Written by Amal Asebriy

UN Women Maghreb and Coca-Cola Morocco joined forces to support rural women’s economic empowerment through the investment in climate-resilient agriculture. Their  program was presented on March 9th in light of International Women’s Day.

This initiative supported by the Coca-Cola Foundation, and set up by UN Women Maghreb, was presented at an event organized this Friday, March 9, in Rabat, with the participation of Ms. Mbarka Bouaida, Secretary of State in charge of Maritime Fisheries, Mrs. Nezha El Ouafi, Secretary of State for Sustainable Development, Ms. Leila Rhiwi, UN Women Maghreb Representative and Mr. Abdou Kadiri, General Manager of The Coca-Cola Export Corporation Morocco.

This program, launched in June 2017, aims to support several groups of women farmers leaders in the regions of Ouarzazate and Essaouira (and Agadir in a future time), through advice, training and strengthening of skills and provides necessary equipments to help them develop agro-ecological activities that generate income.

Two specific results are thus targeted by this program: Rural women’s development of capacities and technical knowledge in agro-ecological practices adapted to climate change, and women farmers’ management of their own cooperatives and income-generating  climate-resilient activities.

“Empowering women, and fostering women’s entrepreneurship, is one of the pillars of our citizen action, not just in Morocco, but around the world,” said Loubna Sabir, Director of Public Affairs, Communication and Sustainable Development of Coca-Cola Morocco, before adding “We are convinced that the sustainable development of societies, particularly rural ones, and their resilience to environmental change, whether it’s global warming or other phenomena, is necessarily executed by economically empowered women with stable incomes.”

With changing climate, women’s already unequal access to land, water and energy is further impacted. As pointed out by Leila Rhiwi, UN Women’s Maghreb Representative, only 1% of rural women own a land along with other barriers that hinder their economic growth like illiteracy, cultural resistance that eventually leads to low mobility in public spaces…
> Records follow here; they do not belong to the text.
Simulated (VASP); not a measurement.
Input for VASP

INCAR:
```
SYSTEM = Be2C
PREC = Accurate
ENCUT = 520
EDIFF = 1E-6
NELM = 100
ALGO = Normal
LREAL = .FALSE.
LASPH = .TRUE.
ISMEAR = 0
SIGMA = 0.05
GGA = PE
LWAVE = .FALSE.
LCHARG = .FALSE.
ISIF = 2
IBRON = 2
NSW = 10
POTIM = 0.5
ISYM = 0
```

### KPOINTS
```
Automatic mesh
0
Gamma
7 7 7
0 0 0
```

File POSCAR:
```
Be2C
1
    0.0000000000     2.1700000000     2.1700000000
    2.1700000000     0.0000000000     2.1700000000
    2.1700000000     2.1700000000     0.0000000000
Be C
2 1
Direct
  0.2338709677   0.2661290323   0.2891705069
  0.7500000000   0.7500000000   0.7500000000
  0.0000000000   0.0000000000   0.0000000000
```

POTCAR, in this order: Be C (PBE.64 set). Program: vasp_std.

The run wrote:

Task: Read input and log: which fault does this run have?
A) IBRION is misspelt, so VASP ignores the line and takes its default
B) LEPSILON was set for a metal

Moreover, Rhiwi highlighted existing gender inequalities and discriminations that constrain rural women’s decision-making power and  participation in their communities. On this note, the official put forward some HCP figures on inequalities of income between men and women: 8 out of 10 women don’t have access to sources of income, as opposed to only 3 out of 10 of men. And 9 out of 10 women are without profitable business compared to 2 out of 10 of men.

The support program aims to strengthen the leadership of women in cooperatives in the regions of Ouarzazate and Essaouira and to provide better market access while preserving the environment.